When I decided to write this blog today, I got so excited that I sprinted up the stairs to retrieve my laptop. I was in a moment of pure exhilaration, when bam, reality hit me, nay tripped me. I ate absolute shit, left to ponder my mortal existence as I lay sprawled out on the very, very hard wooden steps. I heard my mom, dad, and sister call up to me cautiously from down below.
"Dude, are you okay?".
"Yeah", I groaned, " Those stairs came out of nowhere".
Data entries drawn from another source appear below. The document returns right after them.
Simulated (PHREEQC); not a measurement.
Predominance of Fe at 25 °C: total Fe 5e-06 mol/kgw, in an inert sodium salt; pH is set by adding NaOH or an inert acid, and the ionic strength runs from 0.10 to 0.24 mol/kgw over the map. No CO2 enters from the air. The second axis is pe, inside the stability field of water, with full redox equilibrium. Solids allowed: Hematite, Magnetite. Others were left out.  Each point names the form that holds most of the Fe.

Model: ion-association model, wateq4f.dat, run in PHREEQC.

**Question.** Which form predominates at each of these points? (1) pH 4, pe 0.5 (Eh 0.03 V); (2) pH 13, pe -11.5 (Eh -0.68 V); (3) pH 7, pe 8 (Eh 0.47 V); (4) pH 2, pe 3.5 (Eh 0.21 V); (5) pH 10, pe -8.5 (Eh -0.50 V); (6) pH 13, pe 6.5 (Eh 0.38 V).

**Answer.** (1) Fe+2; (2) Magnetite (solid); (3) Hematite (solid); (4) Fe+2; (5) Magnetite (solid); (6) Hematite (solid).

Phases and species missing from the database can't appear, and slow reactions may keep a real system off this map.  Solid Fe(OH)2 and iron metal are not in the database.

Did it feel like the world was trying to humble me? It did. Although, I'm not quite sure why, since the circumstances of my life are enough to keep absolutely anybody is a constant state of humility. At the ripe age of 22, the most exciting part of my week is catching up on soap operas with my parents every Friday, and driving to Dunkin with my sister (a five minute excursion, maximum). Sure, I text my friends so much they probably wish they could block me, I watch enough TV to create my own wikipedia database, and I browse Linkedin like there will be a job called "Alex Hillenbrand's Perfect, Creative Endeavor". As, I peeled myself off the stairs and cradled my laptop in my arms, I realized I had not a moment to spare. If I didn't follow the momentum of my mind, this idea would never see the light of day, and I would have become a Personal Finance writer, practically equivalent of piercing my favorite English Professor in their Shakespearean-encrusted heart.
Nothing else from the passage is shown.